Tech and real estate appear the most awkward of partners. The difference in pace, people and purpose put them at odds, as many who have strived to upgrade the user experience in retail and office space have already found.
Yet the potential prizes of convergence are meaningful: the most obvious is the opportunity to create a seamless, outstanding and more productive experience for customers. The more profound prize tackling climate change – and we know that Proptech will be critical to our industry delivering its full potential in this shared challenge.
Fundamental to achieving these two material wins is the ability to gather, structure and analyse data. For example, to be able to create the most environmentally efficient places and most positive experiences for users, we need to understand in detail how those spaces are functioning in practice and be able to answer wider questions such as: what is the energy consumption of the M&E systems, which are the most popular retail units, or which systems are showing aberrant readings and could be close to failure. And the real insight comes from being able to combine these together, for example to optimise heating/cooling proactively in coordination with actual occupancy data – rather than having to wait for the room to get stuffy and only then respond.
Today this is difficult: operational technology such as building systems have different naming conventions and communicate in different – often locked-in – languages. This makes data integration very challenging, adding more cost and complexity today when we onboard systems into our data environment. And in time, multiple data and naming standards will make trading buildings in and out of a portfolio highly problematic.
How do we tackle this sleeping giant of an issue? We have worked with Arup to create a British Land standard for naming building IoT devices. And it became clear that many others were working on similar documents. British Land, Arup, Google and the Open Data Institute discussed this challenge, and have invited the industry to work with us over the next few months to agree a universal standard we can all adopt. Similar to the impact of the US supermarket industry agreeing in the 1970s to combine their multiple bar-codes into one system, agreeing a single way of describing building systems will reduce the amount of bespoke rework and software translation required when commissioning them and so accelerate their take-up. When you consider the urgency of the climate crisis, overcoming this fragmentation now could fast-track our industry’s improvement and be a significant part of the solution.
50 organisations joined our first meeting in December 2019. Around half said they had been working on an in-house naming convention, and everyone agreed that tearing down this Tower of Babel to create a single version would have significant positive impact.

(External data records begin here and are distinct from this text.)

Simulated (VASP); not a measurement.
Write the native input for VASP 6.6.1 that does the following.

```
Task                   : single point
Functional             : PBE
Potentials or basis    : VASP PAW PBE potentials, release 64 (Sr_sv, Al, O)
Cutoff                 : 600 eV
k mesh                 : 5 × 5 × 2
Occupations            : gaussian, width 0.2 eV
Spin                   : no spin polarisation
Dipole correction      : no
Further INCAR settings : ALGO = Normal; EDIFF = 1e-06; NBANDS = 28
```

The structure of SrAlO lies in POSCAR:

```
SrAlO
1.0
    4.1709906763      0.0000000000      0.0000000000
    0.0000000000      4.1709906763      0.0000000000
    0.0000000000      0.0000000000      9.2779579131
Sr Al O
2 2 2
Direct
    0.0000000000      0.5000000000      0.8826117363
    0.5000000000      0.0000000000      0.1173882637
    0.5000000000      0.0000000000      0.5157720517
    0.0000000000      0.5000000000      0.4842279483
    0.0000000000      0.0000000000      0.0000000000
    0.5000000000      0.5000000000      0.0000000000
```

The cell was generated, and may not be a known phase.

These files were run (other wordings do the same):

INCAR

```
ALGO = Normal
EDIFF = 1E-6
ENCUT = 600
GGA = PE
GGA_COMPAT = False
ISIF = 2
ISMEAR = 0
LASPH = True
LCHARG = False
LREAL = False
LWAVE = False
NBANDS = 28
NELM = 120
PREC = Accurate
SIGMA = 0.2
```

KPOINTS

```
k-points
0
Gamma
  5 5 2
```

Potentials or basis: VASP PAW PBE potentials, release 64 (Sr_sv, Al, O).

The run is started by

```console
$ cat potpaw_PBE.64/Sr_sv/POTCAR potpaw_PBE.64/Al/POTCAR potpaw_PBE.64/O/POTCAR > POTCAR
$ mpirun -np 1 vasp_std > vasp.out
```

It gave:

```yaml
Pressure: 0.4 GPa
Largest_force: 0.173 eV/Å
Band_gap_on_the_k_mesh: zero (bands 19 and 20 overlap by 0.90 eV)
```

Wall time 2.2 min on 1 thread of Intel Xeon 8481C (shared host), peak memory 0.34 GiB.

Capitalising on this strong start, together we will explore existing naming structures and agree one that works for everyone in 2020. This will culminate in an open-sourced standard, with the Open Data Institute steering the process, and the community maintaining updates and changes.
This is our first step in driving a more strategic collaboration around data standards, and the sharing of benchmarking data across our industry. Together, we are creating a platform on which we can build to create places people prefer in the 21st century and the simple transparency we urgently need to alleviate climate change.